Causal discovery uncovers complex relationships between variables, enhancing predictions, decision-making, and insights into real-world systems, especially in nonlinear multivariate time series. However, most existing methods primarily focus on pairwise cause-effect relationships, overlooking interactions among groups of variables, i.e., subsystems and their collective causal influence. In this study, we introduce gCDMI, a novel multi-group causal discovery method that leverages group-level interventions on trained deep neural networks and employs model invariance testing to infer causal relationships. Our approach involves three key steps. First, we use deep learning to jointly model the structural relationships among groups of all time series. Second, we apply group-wise interventions to the trained model. Finally, we conduct model invariance testing to determine the presence of causal links among variable groups. We evaluate our method on simulated datasets, demonstrating its superior performance in identifying group-level causal relationships compared to existing methods. Additionally, we validate our approach on real-world datasets, including brain networks and climate ecosystems. Our results highlight that applying group-level interventions to deep learning models, combined with invariance testing, can effectively reveal complex causal structures, offering valuable insights for domains such as neuroscience and climate science.

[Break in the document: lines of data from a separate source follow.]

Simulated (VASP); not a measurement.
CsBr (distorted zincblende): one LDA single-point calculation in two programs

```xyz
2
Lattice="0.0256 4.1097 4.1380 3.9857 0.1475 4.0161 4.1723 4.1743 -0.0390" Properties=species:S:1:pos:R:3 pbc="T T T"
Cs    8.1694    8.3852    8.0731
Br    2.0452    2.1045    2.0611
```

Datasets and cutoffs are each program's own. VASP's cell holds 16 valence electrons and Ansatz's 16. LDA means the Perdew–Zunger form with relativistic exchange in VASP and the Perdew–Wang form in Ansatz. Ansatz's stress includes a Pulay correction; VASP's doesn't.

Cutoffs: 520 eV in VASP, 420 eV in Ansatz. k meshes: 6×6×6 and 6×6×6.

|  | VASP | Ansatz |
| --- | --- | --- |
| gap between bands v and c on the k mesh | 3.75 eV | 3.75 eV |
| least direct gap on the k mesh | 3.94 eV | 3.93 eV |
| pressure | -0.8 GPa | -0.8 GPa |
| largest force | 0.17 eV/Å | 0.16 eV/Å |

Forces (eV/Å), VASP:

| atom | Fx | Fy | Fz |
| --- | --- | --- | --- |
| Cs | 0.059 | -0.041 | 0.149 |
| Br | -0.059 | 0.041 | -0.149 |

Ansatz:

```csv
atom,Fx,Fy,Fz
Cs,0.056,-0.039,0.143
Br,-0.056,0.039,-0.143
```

翻译：因果发现揭示了变量间的复杂关系，可提升对现实世界系统的预测能力、决策水平及机制理解，尤其在非线性多元时间序列分析中具有重要意义。然而，现有方法大多聚焦于变量间的成对因果关系，忽视了变量组（即子系统）间的交互作用及其集体因果效应。本研究提出一种新颖的多群体因果发现方法gCDMI，该方法通过对训练后的深度神经网络实施群体层面的干预，并利用模型不变性检验来推断因果关系。我们的方法包含三个关键步骤：首先，采用深度学习对全部时间序列的群体结构关系进行联合建模；其次，对训练后的模型实施分组干预；最后，通过模型不变性检验判定变量组间是否存在因果关联。我们在模拟数据集上评估了该方法，结果表明其在识别群体层面因果关系方面优于现有方法。此外，我们在脑网络和气候生态系统等真实数据集上验证了该方法的有效性。研究结果证明，对深度学习模型实施群体干预并结合不变性检验，能够有效揭示复杂的因果结构，为神经科学和气候科学等领域提供重要洞见。